Or, Why The Games Industry Needs To Grow Up.
Why is it that, when it comes to video games, sex is still a taboo topic yet violence is widely accepted?
I first noticed this phenomenon back in my days of working for GAME. Parent would bring Game A up to the counter, with the intention of buying it for Child. I would calmly explain that Game A is rated 18+, and not suitable for Child due to the violence. Parent would usually offer some kind of terribly excuse along the lines of “Oh, well, he’ll just end up playing it anyway” and buy Game A.
That is, of course, unless Game A is GTA or perhaps Saint’s Row and I happened to mention that prostitutes were involved. Parent would then be shocked and horrified, and refuse to buy Game A for Child.
Why is this?
It’s not just parents, either. Unless it’s of the No Russian variety, it seems that gamers rarely bat an eyelid in regards to violence in their favourite past time. But, the moment we get something sexual, all eyes are upon it and we kind of freak out a little bit.
Take the Tomb Raider ‘rape’ debacle, for instance.
The scene itself shows Lara being slightly caressed on her hip by a man who’s holding her captive. Then, she fights back and, if you complete the QTE correctly, she kills him. While presenting the scene, which is implied to show “close physical intimidation”, the developer said that Lara would be a victim of rape.
Now, to say that this caused a bit of a kerfuffle would be an understatement.

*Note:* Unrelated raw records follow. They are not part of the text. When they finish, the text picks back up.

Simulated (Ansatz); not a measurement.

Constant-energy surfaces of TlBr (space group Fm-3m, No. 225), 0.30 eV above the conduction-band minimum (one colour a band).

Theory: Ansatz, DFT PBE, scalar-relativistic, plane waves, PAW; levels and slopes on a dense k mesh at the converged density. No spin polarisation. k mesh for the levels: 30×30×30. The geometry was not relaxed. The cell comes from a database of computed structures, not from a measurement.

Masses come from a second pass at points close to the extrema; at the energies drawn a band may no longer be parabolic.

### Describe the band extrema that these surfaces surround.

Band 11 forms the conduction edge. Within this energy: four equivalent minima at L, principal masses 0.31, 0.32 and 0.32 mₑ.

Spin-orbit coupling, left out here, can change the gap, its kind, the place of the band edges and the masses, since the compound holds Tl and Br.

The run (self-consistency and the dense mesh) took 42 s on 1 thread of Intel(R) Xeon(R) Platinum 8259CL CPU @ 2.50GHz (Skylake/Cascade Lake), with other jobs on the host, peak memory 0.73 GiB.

In my opinion, what should have happened is that the developer should have said “Sorry, I didn’t mean that!”, we should have all watched the scene and gone “Well, nothing wrong there” and then gone about our business.
Instead, it spawned weeks of discussion. The scene itself shows nothing more than a slight caress and, I think, is successful in portraying Lara’s predicament and motives without becoming crude or offensive.
And just look at some of the ways that sex is shown in video games.
In God Of War we have those cringe-worthy QTEs where the camera pans away and we get to look at some innuendo-filled scenery while some woman moans and groans in the background.
In Saint’s Row we get to beat our enemies to death with giant purple dildos.
In Star Wars: The Old Republic, homosexual characters are relegated to their own private planet.
Splatterhouse featured buttplug chairs which could be used as weapons.
And you all know exactly what I mean by Hot Coffee.
I think that the games industry’s biggest problem is that it needs to grow up. Sex is used in games as either a joke or as another form of violence and when a negative story about it makes the news, things are blown entirely out of proportion. We’re not used to seeing sex handled well or at all in games so, when it does appear, we sometimes don’t know how to react to it.
Gaming is still a young medium, and it is still trying to find its feet and discover how to tell its stories. Developers and writers are still figuring out how best to handle difficult issues in their games and this will understandably lead to the odd slip-up.
This bring me back to my original point and might explain why parents (or Fox News) react the way they do. When they hear that there is sexual content in a game, they’re likely to have heard of Hot Coffee or pornographic games from Japan instead of the games which are doing it correctly. Unfortunately, the violence is more prevalent and has been the focus of studies and debate so parents may feel far more informed.
As I said, there are developers out there who are handling sex in games correctly. Or, at least, to a greater degree than the rest. Despite the issues around Makeb, Bioware are applauded time and time again for creating touching scenes which focus on the relationships between characters, as well as their approach to gay and lesbian characters. Sure, sometimes these scenes may feel a little forced, but the approach and intent behind them is admirable.
Similarly, the scene in David Cage’s Heavy Rain (SPOILERS AHEAD!) between Ethan and Madison was slammed for being awkwardly written, directed and acted, but it was a bold attempt at portraying sex in a realistic and mature way.
So, what am I trying to say here?
Hopefully, the more that sex is featured in games, the better it will become, as well as become more accepted and open to debate and rational discussion. That said, we should continue to challenge the levels of violence in games and not stop that just because we’re used to seeing it. As I mentioned previously, video games are still young and I think that we need to allow them more time to mature, grow and develop.
Obviously, this is just my opinion, and I have made sweeping generalisations for brevity. I’ll be more than happy to jump into a discussion with you all!